How has Sunday been treating you?! :D
Imma back with this post titled RANDOM as I couldn't really put a specific title on exactly what this whole blog post about,
and it's all about random issues that has been going on my head lately.
First, updating about my life! Just in case if you are wondering, I am currently still studying in SIM, pursuing a beautifully titled degree- Banking And Finance from UOL ( University of London).
WHICH I REALLY REGRETTED A LOT. AND I MEAN IT.
If you are really interested in all the Banks, all that investments, tradings, or if you are really interested in being an investment banker, then this is the course for you.
Otherwise, you'll be suffering like YOURS TRULY :(
I cannot emphasize how much I loathe FINANCE MODULES! I just can't understand all that Math going on! Yeah it's just simple math but there's a lot of theory and understanding on how these Math works and how you gotta apply them :/
AND NOW BOILS DOWN TO THE NEXT QUESTION!
THEN WHY YOU TAKE/ CHOOSE THIS COURSE?!
1. I have worked in a local bank for 2 years before deciding to go back to school. I felt that working bank was pretty stable, so I didn't mind pursuing a Banking degree so it will be easier for me to get back in.
2. MUM. She went with me to the open house.
The scenario at the Open House:
ME : Let's see if there's any Marketing courses here.
* Saw RMIT booth and walks over*
*Mum flips open the course of study brochure*
MUM : *with a frown* Not good enough, course modules are too brief
* Saw UOL booth, heard a lot of people choose UOL, walk over to booth*
ME: HUH here no courses I like leh, only relevant one is Banking And Finance
*Mum flips open the course of study brochure*
Mum: This one is better, choose this one.
ME : Orh.
So that is how I landed myself into this bottomless pit hole which I really didn't like it at all.
No kidding, not a single module I am interested in, in exception for one module, which is my elective, Elements of Socialogy and Psychology ( ESAP ) for short.
To be honest, the course of study that I am really really interested in, is Communications, Journalism Degree, which is sadly, only offered in University of Buffalo.
I couldn't afford it at all, so I thought Marketing would sound more interesting instead.
After all I thought, how hard can the Math be, just simple calculations! How is that tougher than the 2semesters of Engineering Math I took in Poly?
I was so so so wrong.
I always have the conception that, business modules are all about just memorising, well at least my friends in business courses gave me that impression- in poly.
And my friends still told me, Econs very easy, just MEMORISE WILL DO.
How hard can memory work be, right? I thought.
Thank god for my boyfriend, I am really really glad to have met him and he has been helping me in all the ways he can for those horrible FINANCE MODULES which I could never understand!
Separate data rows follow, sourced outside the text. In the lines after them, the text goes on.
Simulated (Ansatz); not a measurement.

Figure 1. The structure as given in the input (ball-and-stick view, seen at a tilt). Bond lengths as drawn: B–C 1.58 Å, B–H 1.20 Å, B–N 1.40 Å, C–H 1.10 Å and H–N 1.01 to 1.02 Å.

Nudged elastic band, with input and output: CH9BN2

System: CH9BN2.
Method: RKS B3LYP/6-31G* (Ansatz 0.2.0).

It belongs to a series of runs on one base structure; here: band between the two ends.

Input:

These finance modules require you to think like a Businessman / Finance person, which I feel, to be able to feel that the course material is like a breeze to you, you need to have business/ finance intuition.
Which sadly, I have to say, I do not have.
Many of a time, I find it hard to understand the concept because I fail to think alongside on how Businessmen thinks :/
Sometimes I do feel I am really really stupid, and boyfie told me this, which I felt it was really true.
"Ask a fish to climb the tree and it will believe it's whole life that it is stupid"
Which, I felt it was really comforting and encouraging cause I know all these aren't my strong points.
Of course I can't excel so well in this path.
So to you readers out there, if you are doing something which you are not good at, and you aren't doing exceedingly well and you feel dejected, fret not!
I know how lousy that feels, I've cried many a times studying, felt like giving up but hey, sometimes Life does not throw us a choice, (or in my case, I could have a choice, but that's not so desirable I will need to defy my mum and imma not gonna encourage you guys to do that) and we just need to pass the phase and move on.
"We know we have our own strengths and weaknesses, you are not born stupid, nobody is"
that is what my boyfriend always tells me when I feel downright stupid.
He'd start listing my strengths like, I am musically talented in Piano, I could listen by ear to the piece and sort of like, try to get the song out just by trying to identify the keys after listening to the song.
I am a language person, with creativity. Not bound by formulas,math, I have my own style of creation.
When I say Art, I am referring to things like, Piano, Languages, or even Art itself!
I love using creativity in my work, not something so boring, haha.
Guess I am just that, so I can't really appreciate all the Finance, Numbers, the Beauty of it all.
"It's like someone just hit the Snooze button and it is okay for me to sleep in for another 5 minutes" as quoted from Confessions of a Shopaholic haha.
I love that movie. I could totally understand and put myself in the shoes of her haha, I don't wanna mention how many times I rewatched that movie cause I could totally re-enact the movie LOL.
This is one of the reasons why I go into blogging too.
Since I am not able to be a journalist/editor of a magazine, I could be my own writer, not bounded by any topics to write about and letting my creativity flow.
It feels really great to pen it down somehow, you know, you just need a space to pour out your inner thoughts too, and I am not shy to share this; Cause I know some of you guys are having your O's right now, and probably are mugging out in the late hours out there... And maybe some of you are feeling stressed, dejected when you do not understand all the y = mx+c...
JIA YOU OKAY!
This is not the time to feel dejected!!!
Press on, it is only a phase.
Do well for it, don't leave any regrets and move on to the next phase/ chapter of your life!